This annotation is compiled from comments written on 28 Jan. 2005, 4 Feb. 2005, and 29 Aug. 2006:

The premise of this book is to challenge prevalent assumptions of the 'critical thinking' literature, i.e. that limiting critical thinking to an expose of logical fallacies and to concentrate exclusively on the formal aspects of rational thinking just won't do the job. All this is true, and several of the essays provide more comprehensive models of reasoning, all except the feminist essays (and the postmodernist ones—usually the same), all of which are garbage. We can find similar things going in feminist philosophy of science, similarly trashy.

I have a strong aversion to the use of feelgood language as a tool of manipulation, which this book seems to represent: keywords like "empathy", "gender", "feminism", "community", "nonobjective", "sensitive," "empowerment" are red flags. What is most alarming and depressing here, if my hunch proves to be correct, is a move not beyond formalism, but beneath it, i.e. towards an illiberal irrationalism in the guise of emancipation. This is just the worst of the mentality that came out of the self-indulgent childishness of the '60s, which at least was sufficiently undertheorized at the time not to yield the monstrous intellectual constructs whose institutionalization began in the '70s and exploded into pop culture in the '80s. It is truly mind-boggling and distressing how this poison has insinuated itself into the commonsense of liberal and radical intellectuals. Some of them seem to be amnesiac about their own history. (Once again my trademark slogan for explaining our current state: “It's the '70s, stupid!”)

The move beyond formalism seems to be a pretext to retool critical thinking in an irrationalist format exploiting the obscurantist comfort language of communitarianism and feminism. What could serve as a more fitting example of the counteracting of the expansion of social vocabulary by philosophical contraction?

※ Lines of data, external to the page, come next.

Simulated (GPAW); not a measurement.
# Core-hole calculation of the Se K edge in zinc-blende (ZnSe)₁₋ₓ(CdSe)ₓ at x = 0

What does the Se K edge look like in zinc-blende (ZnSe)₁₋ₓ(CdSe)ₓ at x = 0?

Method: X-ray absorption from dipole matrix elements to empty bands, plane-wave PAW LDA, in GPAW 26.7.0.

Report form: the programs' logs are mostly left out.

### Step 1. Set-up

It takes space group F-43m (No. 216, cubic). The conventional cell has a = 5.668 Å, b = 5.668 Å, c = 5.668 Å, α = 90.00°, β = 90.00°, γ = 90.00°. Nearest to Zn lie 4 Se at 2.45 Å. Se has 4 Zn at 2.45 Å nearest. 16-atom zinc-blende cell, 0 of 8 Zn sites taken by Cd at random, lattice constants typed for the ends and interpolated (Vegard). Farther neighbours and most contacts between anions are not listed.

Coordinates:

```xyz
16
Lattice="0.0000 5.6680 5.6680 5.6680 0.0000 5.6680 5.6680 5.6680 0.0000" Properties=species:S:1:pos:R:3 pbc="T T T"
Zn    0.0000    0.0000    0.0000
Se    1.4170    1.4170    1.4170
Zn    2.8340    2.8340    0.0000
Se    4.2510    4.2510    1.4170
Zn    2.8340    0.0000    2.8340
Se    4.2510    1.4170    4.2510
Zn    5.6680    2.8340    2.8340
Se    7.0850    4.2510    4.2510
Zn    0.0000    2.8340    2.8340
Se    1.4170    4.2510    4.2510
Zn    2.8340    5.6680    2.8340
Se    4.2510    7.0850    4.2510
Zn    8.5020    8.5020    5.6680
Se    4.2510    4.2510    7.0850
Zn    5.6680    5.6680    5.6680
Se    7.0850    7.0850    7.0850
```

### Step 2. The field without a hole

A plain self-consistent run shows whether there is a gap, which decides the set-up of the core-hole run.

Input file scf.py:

As a counterweight, consult the essays of Karl Maton, who has analyzed the logic of knower vs. knowledge modes of legitimation, characterizing the new knower mode as the inverted correlate of the divine right of kings. I'll add that the proliferation of identities coincides, curiously, with the eclipse of the individual.

References:

Popes, Kings & Cultural Studies: Placing the commitment to non-disciplinarity in historical context” by Karl Maton

Historical Amnesia” by Karl Maton & Rob Moore

Saturday, October 9, 2010

Asian Philosophy & Critical Thinking

Asian Philosophy and Critical Thinking: Divergence or Convergence? by Soraj Hongladarom

The author poses the question as to whether critical thinking culture-specific (e.g. Western). His project is summarized as follows:
In this paper, I attempt to argue that critical thinking is not necessarily incompatible with Asian traditional belief systems. In fact I will show that both India and China do have their own indigenous traditions of logical and argumentative thinking. Since the logical traditions within both Indian and Chinese cultures were perceived to be not conducive to their respective ideals, they were eventually supplanted by the more dominant traditions which did not emphasize criticism or argumentation as much as social harmony or intuitive insights. I will further try to show that, since the logical traditions are already there in the major Asian cultural traditions, they can and should be reexamined, reinterpreted and adapted to the contemporary situation. This would be an answer to the Western educators who have found no such tradition in the East.
This immediately raises the question as to the relationship between logic and critical thinking. There are now various schools in the study of critical thinking, not all limited to the baseline enumeration and analysis of logical fallacies. (Note the bibliography.) However, the history of logic is rather peculiar in its ties to metaphysics and theology, and thus there is no need to suppose that logic automatically engenders critical thinking; to the point, critical thinking that challenges a presupposed dogmatic viewpoint. Training in logical argumentation has historically been proven to be good training ground for the production of heretics, an unintentional by-product of fairly rigid institutionalization.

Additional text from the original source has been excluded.